Sometimes success can be detrimental. Or at least that’s what Ray Dalio wants to believe about bitcoin. Yes, we are talking once again about legendary investor Ray Dalio — a guy whose flip-flops on BTC can be equally amusing and nauseating.
In late March, Dalio compared bitcoin to gold… but in terms of regulations and bans. Now this time, he claims that the success of cryptocurrencies may be what brings them down.
With all fairness to Mr. Dalio, he seems to be one of those people who gets taken out of context by the media regularly. His first clear opinion on bitcoin was that it was a hell of an invention. Then, he commented on possible government bans on cryptocurrencies. Honestly, all of this felt like he was conspiring to prevent the dollar from losing its value to BTC.

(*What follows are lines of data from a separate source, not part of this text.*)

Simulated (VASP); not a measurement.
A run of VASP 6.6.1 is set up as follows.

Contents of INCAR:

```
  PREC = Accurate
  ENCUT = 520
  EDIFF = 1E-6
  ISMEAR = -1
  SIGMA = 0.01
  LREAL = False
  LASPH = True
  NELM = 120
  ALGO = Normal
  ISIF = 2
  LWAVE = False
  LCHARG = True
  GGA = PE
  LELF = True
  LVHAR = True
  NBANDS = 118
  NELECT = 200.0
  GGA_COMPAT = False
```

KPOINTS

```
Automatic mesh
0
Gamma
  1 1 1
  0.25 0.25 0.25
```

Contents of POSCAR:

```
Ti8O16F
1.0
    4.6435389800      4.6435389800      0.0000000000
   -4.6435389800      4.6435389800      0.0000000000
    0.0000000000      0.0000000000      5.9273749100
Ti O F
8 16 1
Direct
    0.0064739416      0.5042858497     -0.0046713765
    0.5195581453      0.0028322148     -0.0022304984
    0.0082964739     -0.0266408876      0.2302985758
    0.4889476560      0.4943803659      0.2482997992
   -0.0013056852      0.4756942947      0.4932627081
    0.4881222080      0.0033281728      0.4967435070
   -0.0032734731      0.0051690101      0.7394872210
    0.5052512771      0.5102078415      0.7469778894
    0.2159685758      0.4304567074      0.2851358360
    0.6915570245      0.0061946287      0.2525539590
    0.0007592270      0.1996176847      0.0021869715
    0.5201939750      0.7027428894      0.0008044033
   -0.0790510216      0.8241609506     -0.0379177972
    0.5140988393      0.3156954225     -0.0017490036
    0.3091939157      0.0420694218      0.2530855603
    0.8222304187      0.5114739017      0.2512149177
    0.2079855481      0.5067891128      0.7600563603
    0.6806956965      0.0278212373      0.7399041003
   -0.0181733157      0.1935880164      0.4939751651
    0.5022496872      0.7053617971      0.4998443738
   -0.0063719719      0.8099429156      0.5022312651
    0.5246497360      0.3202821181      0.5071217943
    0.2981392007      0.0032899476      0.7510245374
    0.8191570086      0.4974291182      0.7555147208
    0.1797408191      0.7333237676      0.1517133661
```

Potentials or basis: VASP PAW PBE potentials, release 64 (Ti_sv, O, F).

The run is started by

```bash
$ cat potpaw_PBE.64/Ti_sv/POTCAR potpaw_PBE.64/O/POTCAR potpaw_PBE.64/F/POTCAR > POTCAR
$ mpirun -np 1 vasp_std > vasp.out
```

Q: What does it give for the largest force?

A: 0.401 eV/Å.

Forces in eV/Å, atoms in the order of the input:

Although he’s maintained that cryptocurrencies are excellent economic vehicles, the media only shared the part about him saying that the government would ban bitcoin.
Dalio, however, has always been open to crypto. He is not advocating a cryptocurrency ban. Yet, he does state that the very success of cryptocurrencies could bring much tougher regulations.
IS BITCOIN POWERFUL ENOUGH TO BE A THREAT?
So, here’s the thing. When you go to the grocery store and overhear the checkout person talking about bitcoin with a customer, that’s when you understand just how big BTC has become. From the world’s biggest billionaire to a math teacher in your local school, everyone these days seems to know what BTC is.
That’s powerful. And it might be dangerous, at least to the U.S. government.
That’s exactly Dalio’s main point. The debate as to whether bitcoin is a store of value or a payment system is for all practical purposes over as people are using it for the former. Bitcoin may go up a lot or down like never before but a Satoshi will always be a Satoshi. And at the current rate, bitcoin will outpace dollar inflation and is a better investment than gold.
REGULATIONS IN SIGHT?
Ray Dalio is referring to this when he says that the biggest risk for cryptocurrencies is its own success. He claims that this success could attract strong regulators. Dalio says that no government wants to have an alternative currency as a store of wealth.
These warnings come at a rather delicate time. Not only is the market, in general, dropping rapidly, but we also have regulatory movement.
Recently Andrew Bailey, president of the European Central Bank (ECB), said bitcoin has no intrinsic value adding that investors should be ready to lose it all. Also, Gary Gensler, the new chairman of the Securities and Exchange Commission (SEC), has stated that his agency will work on a regulatory framework to protect the investor.
In conclusion, while Dalio remains bullish on crypto, he is careful to tread lightly about the situation. He insists that regulation is not going to be regulation per se, but rather shocking taxes.
The truth is, regulation will come sooner or later. And we can only expect and hope it will make things better for investors. So maybe Dalio is right, maybe he’s not. But what we do know is that his propensity for predictions will likely continue.